Stephen Colbert says goodbye to Stephen Colbert

Stephen, we hardly knew ye.

(CNN) – Comedy Central’s “Colbert Report” ended its 9-year run Thursday night.

In the past 1,442 episodes, he’s interviewed presidents and celebrities alike, had a NASA treadmill named after him, and hosted a rally on the national mall.

In all truthiness, it was undeniably the best television finale I have ever been on, if barely. After a celebrated 9 year run, Stephen Colbert – the character, not the comedian – bid a fond farewell to the Colbert Nation last night. He said, “If this is your first time tuning in, I have some terrible news.”

He’s been a satirical newsman since 1997. He was first a correspondent on The Daily Show two years before Jon Stewart came on board. Now, after nine years, Stephen Colbert ended his run as Stephen Colbert the satirical newsman.

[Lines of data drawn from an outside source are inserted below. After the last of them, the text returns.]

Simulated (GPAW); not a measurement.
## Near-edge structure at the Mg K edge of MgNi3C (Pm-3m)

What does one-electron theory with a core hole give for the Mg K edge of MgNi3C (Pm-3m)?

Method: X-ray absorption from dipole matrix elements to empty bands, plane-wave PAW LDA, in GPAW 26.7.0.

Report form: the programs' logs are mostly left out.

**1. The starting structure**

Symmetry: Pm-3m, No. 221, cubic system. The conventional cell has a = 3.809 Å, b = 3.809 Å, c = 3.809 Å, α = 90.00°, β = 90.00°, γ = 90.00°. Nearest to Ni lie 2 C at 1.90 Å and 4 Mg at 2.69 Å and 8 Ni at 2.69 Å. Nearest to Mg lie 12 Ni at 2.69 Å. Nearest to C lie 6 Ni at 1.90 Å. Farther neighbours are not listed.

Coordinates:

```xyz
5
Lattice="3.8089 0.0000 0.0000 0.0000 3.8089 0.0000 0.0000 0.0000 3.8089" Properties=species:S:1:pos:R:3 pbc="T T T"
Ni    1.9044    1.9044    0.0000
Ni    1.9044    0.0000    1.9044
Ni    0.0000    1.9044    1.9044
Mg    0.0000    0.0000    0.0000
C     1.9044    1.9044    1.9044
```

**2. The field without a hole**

Stars from the silver screen, politics, pop culture, media, science, music, the military, Muppetry, and the 4pm hour of CNN joined in one voice to sing him farewell. Even Henry Kissinger awkwardly swayed as Big Bird carried the tune.

Colbert took the helm of the Report in 2005.

Jake Tapper, CNN: “It’s the WH Correspondents dinner in 2005 before you got the show.”
Stephen Colbert: It’s you, me, Tom Brady, and the guy from Gray’s Anatomy.
Tapper: You get up at some point during the meal.
Colbert: I said excuse me.
Tapper: You’re very polite. You get up, about 45 minutes later you came back, and said ‘I just made a deal to have my own show’.
Colbert: I told you what it was, and you said it was a terrible idea.
Tapper: I loved you as a correspondent.
Colbert: You kind of poured cold water all over it.
Tapper: I was worried about it.
Colbert: You were.
Tapper: I was worried thinking-
Colbert: It was like HEY! What?! Why aren’t you happy for me?
Tapper: I was very happy for you. I was worried. I didn’t know if you could do the character for a half hour.
Colbert: I didn’t either. I knew I could do if for a half hour. I’m not sure I could do it a half an hour more than once. I thought by the second night people might go, “That guys a complete a-hole, why would I watch him?”

I have never been more delighted to have been so staggeringly wrong. Colbert told me, “Your instincts are terrible. Not your journalistic instincts, your show business instincts.”

What a wild ride it has been. From hosting the White House Correspondents’ dinner and roasting President Bush, to hosting his show in a war zone. And of course all of this:

Colbert: “The Truthiness is all those incredible things I did. Running for president, saving the Olympics, Colbert Super-Pac, treadmill in space, the rally to restore sanity and or fear, I didn’t do any of that. You the nation did that. I just got paid for it.”

Colbert is moving up the street in Manhattan to CBS and the famed Ed Sullivan Theater, where he’ll succeed David Letterman as the host of The Late Show. He’ll retire the faux punditry of Stephen Colbert and just be Stephen Colbert.